Yes. In addition there's https://docs.google.com/document/d/1ApM09ygFdNBHjQogYJ_rUwGyFcCplWZFhcJfsUFkFQM/edit which is intended for consumers who want to add custom page load metrics, but has some useful architecture details (which page loads are tracked and which aren't etc - see the 'Which page loads are tracked by PageLoadMetricsObservers?' section for details).

These are great, thank you!

On Tue, May 2, 2017 at 5:35 PM, Rick Byers <rby...@chromium.org> wrote:
Hey Bryan,
I realized UseCounters not working correctly with OOPIF is likely to become urgent, and I'm thinking your suggestion of extending PageTimingMetricsSender to handle use counters is probably the right way to go. But I wanted to ask a few more questions about it to make sure (feel free to point me at any design docs - I didn't find any with a quick search). If the answers to these questions suggest this is likely the right path forward, I can write up a design doc with more detail.

This sounds great. I think existing page load metrics implementers will benefit from being able to determine which use counters were activated for a given page.

1) Unified notion of "Page visit"?
The trickiest bit of UseCounters is probably correctly correlating to and counting the notion of "page visit". It seems like we should be doing this once for all page visit scoped metrics, and this seems to me like the main advantage of unifying page load and UseCounter metrics. I think our concept of what a "visit" should be essentially the same as the loading team's, right? In particular, we want something that's well correlated to the user's notion of a "page" - i.e. it's largely irrelevant to the user what sort of frame navigations happen while they're using a web page. Conceptually I think "did this page break" and "did this page load fast" are referring to the same scope.
Yes I think this is true. There are complexities here WRT "page load end" if that's when you want to collect metrics. Often the "end" of a page load from the renderer's perspective will happen during fast shutdown, so there is no time to log metrics.

Loading team solves this by IPCing relevant data to the browser process.

RE: fast shutdown, it's correct that any process that's killed by fast shutdown within 1 second will not get to report any data buffered in the render process. We decided that this was a reasonable tradeoff between accuracy and IPC overhead.

Our thinking here is that if something happens just 1 second before the page dies, then it's unclear that could have had a meaningful impact on the user experience, and thus maybe it's actually reasonable (or better) to not really count it as having happened. This may not be valid for some uses, in particular any features that persist information for longer than the lifetime of that page, but it's been an ok tradeoff so far.

Yep that makes sense. I think we'll be able to test this hypothesis by recording both a new UMA histogram along with our existing one and looking for non-trivial differences in the data.
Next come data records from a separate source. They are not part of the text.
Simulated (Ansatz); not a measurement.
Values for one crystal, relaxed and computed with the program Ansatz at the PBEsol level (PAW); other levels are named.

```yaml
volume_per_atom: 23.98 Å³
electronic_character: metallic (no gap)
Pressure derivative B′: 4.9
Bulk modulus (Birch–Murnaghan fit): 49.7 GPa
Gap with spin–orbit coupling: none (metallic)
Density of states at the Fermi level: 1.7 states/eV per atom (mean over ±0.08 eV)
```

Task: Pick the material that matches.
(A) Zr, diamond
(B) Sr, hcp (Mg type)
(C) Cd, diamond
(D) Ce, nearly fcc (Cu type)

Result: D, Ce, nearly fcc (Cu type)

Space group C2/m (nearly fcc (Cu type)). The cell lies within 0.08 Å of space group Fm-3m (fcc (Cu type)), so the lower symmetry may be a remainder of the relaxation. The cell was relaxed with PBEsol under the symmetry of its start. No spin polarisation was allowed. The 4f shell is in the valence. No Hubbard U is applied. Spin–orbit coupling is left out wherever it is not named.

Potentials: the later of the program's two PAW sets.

We can definitely revisit the 1 second threshold, shortening it etc, if we think that might be important to do so. One thing I could do is run a field trial with varying thresholds and see how much of a difference there is in resulting metrics, to find the optimal tradeoff between delay and accuracy.

One more detail here: for non-fast-shutdown, we do flush any buffered updates in the destructor, so we will report all metrics as long as the full destruction path is allowed to run.

Ah, great! Do you know if that includes the case of a page navigating itself like the user clicking on a cross-origin <a> link or a JS redirect? We want (and probably have), for example, people to be able to have UseCounters around navigation behavior (eg. how often does a cross-origin iframe navigate the main frame with window.top.location=foo).

2) Handling of different schemes
What about special schemes like chrome:// and chrome-extension:// - do you treat those the same as https:// from a metrics perspective? Ignoring at least chrome:// seems important for UseCounter (otherwise pages like the NTP can bias our metrics). I think it's OK if we have a different policy here, but it might be useful to share some logic.
We probably restrict things too much here. You can look at page_track_decider for the logic of which pages we track in page_load_metrics code.

Right, as Charles notes we ignore some types of commits in the main frame. In particular we ignore non http/https pages.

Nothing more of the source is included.